UAE Mortgage Lenders Lower Key Requirement, Boosting Off-Plan Property Buyers

Off Plan Property Buyers Dubai

UAE Mortgage Lenders Reduce Off-Plan Project Completion Requirement to 50% from 80%

After lenders gradually loosened the standards on project construction levels, new off-plan property buyers in the UAE are beginning to receive mortgages more quickly than in the past. Banks are now willing to lend when a project is 50% complete or higher. As opposed to the past when they would only do so after it had reached the 80% mark.

By doing this, UAE property market as a whole will have better chances of attracting new local and international purchasers. Many newcomers to UAE, even among resident buyers, would have needed more time to obtain mortgage approval in the past. Banks are aware of the need to keep funding available. According to industry sources, particularly as the Dubai real estate market increasingly depends on off-plan launches to meet demand.

Even after 10 rounds of interest rate increases by the US Federal Reserve and the UAE’s banking regulator, the requirement still exists. (The Fed is unlikely to add another rate hike this week.)

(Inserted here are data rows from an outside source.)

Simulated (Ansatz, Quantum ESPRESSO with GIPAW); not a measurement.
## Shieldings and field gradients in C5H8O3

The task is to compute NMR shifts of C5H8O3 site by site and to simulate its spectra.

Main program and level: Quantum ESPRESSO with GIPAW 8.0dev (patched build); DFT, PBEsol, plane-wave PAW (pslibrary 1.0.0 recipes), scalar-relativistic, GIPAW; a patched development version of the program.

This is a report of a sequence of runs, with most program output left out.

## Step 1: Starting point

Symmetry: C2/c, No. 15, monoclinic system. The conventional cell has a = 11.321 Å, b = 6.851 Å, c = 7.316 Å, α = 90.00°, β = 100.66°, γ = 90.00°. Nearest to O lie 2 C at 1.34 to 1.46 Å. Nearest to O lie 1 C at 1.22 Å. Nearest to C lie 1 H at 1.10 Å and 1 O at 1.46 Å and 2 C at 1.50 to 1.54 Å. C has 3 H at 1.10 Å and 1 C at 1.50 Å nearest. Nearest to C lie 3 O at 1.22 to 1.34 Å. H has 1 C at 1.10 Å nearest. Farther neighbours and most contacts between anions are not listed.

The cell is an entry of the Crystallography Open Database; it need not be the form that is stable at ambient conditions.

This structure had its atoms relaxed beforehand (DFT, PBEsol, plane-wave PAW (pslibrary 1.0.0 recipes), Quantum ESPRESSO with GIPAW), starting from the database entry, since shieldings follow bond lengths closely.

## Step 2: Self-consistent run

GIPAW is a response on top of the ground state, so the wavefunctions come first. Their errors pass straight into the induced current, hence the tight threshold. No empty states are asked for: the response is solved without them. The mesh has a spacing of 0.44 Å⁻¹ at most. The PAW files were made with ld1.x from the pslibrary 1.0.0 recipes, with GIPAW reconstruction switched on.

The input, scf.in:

Shreen Gupta, CEO and Partner at Grid Properties, in collaboration with Dubai-based investment firm GII, is actively pursuing a substantial property development portfolio in Dubai. According to Gupta, certain lenders are now willing to provide residents with a loan-to-value ratio of 75% once the off-plan project surpasses the 50 percent threshold. This development presents favorable opportunities for aspiring property buyers in Dubai. (Grid also has two projects in London, including one which is finished and features a partnership with the clothing company Elie Saab.)

“The LTV funding for a non-resident investor is 50% of the property value. What matters is that mortgage lenders are not delaying their payments until the project is almost finished.

An increasing number of new residents and first-time foreign buyers in the UAE are more interested in sub-Dh5 million houses. While the Dh10 million property deals featuring foreign investors are often done in all-cash mode. Who would also favor some developer finance assistance or have mortgages to settle?

Additionally, asking prices in Dubai are up 20–30% from mid–late 2021 levels. Thus, potential buyers will be required to put down a larger amount of their own money. Which can put them in a difficult situation once the installment plans begin. Therefore, any mortgage finance that arrives by the time a project reaches 50% completion will be quite helpful.

The majority of developers strive to receive 50% of the value of the property during the development and handover phases, according to Gupta. Some developers provide 1% monthly installment plans. However, with all the other upfront payments still needed, there is not much that can be done through them.

The 4% registration fees with DLD, the deposits needed to obtain utility connections, etc. are among those additional expenses. That would amount to about 30% of the property value being taken in and taken out altogether.

Mortgage Lenders Now Have More Freedom

The “more tolerant” lending standards that banks use for off-the-plan acquisitions have also been mentioned by other sources in the real estate market. Dubai off-plan sales ratio to ready homes is presently 50-55%, with potential for further growth.

Reducing the project completion restriction from 80% is cited as one of the top strategies by an estate agent to sustain the real estate market boom in Dubai. This would benefit homebuyers who spent between Dh1 million and Dh3 million on their residences and are looking for mortgages to cover a large portion of their obligations.